I'm not fully happy with this arrangement, as it effectively downloads
OCRmyPDF twice, not to mention the lengthy setup time overall.
Will need to try separate build/run images in the future, but now just
get it working again.
setuptools_scm barfs because it can't find the version, because Docker hub
retrieves the application from Github in a way that omits the necessary
details.
I suppose there is a certain logic to Docker only using the tagged
released versions from PyPI, so go with it. The other attractive option
is to nix setuptools_scm.
debian and ubuntu both install unpaper 0.4.2 or so. No .deb packages
available at higher version numbers although ArchLinux had something.

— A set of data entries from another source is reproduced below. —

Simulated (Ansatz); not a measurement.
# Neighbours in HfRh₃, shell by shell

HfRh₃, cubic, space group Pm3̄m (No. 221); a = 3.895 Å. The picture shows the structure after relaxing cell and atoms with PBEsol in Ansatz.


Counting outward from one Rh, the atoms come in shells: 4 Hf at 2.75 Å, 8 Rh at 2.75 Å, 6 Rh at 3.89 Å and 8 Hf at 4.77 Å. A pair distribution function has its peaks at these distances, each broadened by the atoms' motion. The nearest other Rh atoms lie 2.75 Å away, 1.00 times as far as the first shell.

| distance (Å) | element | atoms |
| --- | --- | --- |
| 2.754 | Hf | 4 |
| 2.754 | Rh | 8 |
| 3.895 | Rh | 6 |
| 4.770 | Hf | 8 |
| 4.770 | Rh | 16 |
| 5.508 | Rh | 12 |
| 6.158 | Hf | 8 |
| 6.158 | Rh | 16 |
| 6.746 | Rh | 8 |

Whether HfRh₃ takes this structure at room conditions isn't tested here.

Considered making a separate image to handle building and install but
decided that was a premature optimization at this point, so just build
the unpaper that works. All tests pass.
Switched from Ubuntu to debian:stretch because stretch has more recent
versions of our binary packages and starts smaller. In particular,
stretch has both pillow==2.9.0 and reportlab==3.2.0 available as system
packages which saves the considerable hassle of install a toolchain.
Instead, a pyvenv is set up with access to system's site-packages (note:
needs two steps), making the binary-dependent packages available. Then
the remaining packages are installed into the pyvenv with --no-cache-dir
to avoid saving files. And there we are.
Image is still very large (>500 MB), but programs like reportlab require
font rendering capabilities so they pull in large portions of the Linux
graphics stack. Not much will shrink that.